Darkness, pain and dignity!

With the recent Feast of the Assumption, we were reminded of the great dignity of our human condition. That special belief of our Catholic story, that Mary was assumed into heaven, body and soul, was long held by people of faith before being officially proclaimed as a dogma of our faith by Pope Pius XII in 1950.

It is greatly significant that this was proclaimed not too long after the end of World War II. In today’s world of course, we have technology that allows instant communication. Obviously this was not so at the end of the war and it took some time for the stories of horror to filter around the world. It must have been a frightening reality for people to come to realise how representatives of the world’s leadership had committed the world’s population to such unspeakable and large scale trauma, pain and loss. With the gradual release and sharing of photographs and stories, human lives and their physical bodies looked more and more like they’d been treated as expendable trash. So many dead military and civilian lives from all ‘sides’ of the horrific conflicts were not even identified, leaving remaining loved ones unable even to honour lost life with burial.

Mary and The Assumption – a feast of humanity

On top of this darkness, the Pope proclaimed a powerful story of light; the Assumption of a human – one of us - Mary. It was and is a belief that honours the whole of human life, including the physical body, as sacred and enduring. As Mary was physically assumed into heaven, and in our spiritual tradition made queen of heaven, we were given a special link to the big picture of life. Her prayers of intercession for us are real, adding to the true connection with us and knowledge of us in heaven, by name, even now. We are already part of the ‘communion of saints’.

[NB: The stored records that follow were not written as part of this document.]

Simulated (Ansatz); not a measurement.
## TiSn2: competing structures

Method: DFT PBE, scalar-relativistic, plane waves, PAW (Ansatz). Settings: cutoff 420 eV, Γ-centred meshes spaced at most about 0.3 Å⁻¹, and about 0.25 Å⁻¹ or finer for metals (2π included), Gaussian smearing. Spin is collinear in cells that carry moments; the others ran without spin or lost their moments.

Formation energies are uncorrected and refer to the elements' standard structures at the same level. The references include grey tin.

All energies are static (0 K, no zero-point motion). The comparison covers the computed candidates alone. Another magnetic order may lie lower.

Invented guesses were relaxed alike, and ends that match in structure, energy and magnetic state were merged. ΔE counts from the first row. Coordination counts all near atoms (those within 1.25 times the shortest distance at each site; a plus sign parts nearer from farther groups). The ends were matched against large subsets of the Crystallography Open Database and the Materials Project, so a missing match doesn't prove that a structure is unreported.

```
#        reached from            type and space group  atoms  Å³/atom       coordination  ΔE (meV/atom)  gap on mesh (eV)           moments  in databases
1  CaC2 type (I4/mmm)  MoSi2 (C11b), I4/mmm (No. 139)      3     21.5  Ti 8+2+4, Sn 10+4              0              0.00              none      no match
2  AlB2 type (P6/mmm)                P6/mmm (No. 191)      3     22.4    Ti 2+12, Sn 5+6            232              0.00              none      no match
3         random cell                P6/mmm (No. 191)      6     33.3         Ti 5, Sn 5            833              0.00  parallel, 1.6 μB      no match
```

Such a story and such a feast potentially gives great comfort and strength to our human existence, even and especially in the face of horrors such as war. Such a story and feast proclaims God’s victory for us over all that threatens. Yes there are newer challenges and fears that exist in our world this century, but the statistics of war horror are not a patch on the realities of last century. Likewise the rate at which the wider creation was being destroyed last century is being addressed hugely more significantly now. There is a long way to go as we are currently hearing from Pacific leaders whose people are losing homes through climate change. But we can be thankful that last century’s gross misuse of the world’s resources has entered our global consciousness. The Assumption, as a feast of human dignity, calls us to be active players in continuing to build the hope and joy of God’s view of life on earth and of all creation.

The image here is a statue of Mary at St Ignatius Church, Yotsuya (Tokyo, Japan). Mary remains an inspiration across many cultures and is experienced as a beautiful companion in our prayer; a particular and special human link for us into the heart of Jesus.

Hence our Catholic ‘holy days of obligation’

So significant is the Assumption to who we are as human, and the hope and identity into which we are called, that it is one of our designated ‘holy days’ – along with each Sunday and Christmas Day. These are the core days of the year on which Catholic Christians make a priority to gather at the Lord’s table and be graced together. We are a people called to be hope and life for the world – together, not alone - as the Body of Christ. Our faith - together – is fundamental to what it means to be followers of Christ. Our pattern of life is to come together in faith and witness to God as the source of life. Hence as Catholics we say that our gathering is not negotiable. We commit to it as an obligation to each other and to God, in love. And in that pattern of life, we receive our dignity anew – the grace of the Sacraments - in order to go out as the Body to shine Christ in the world.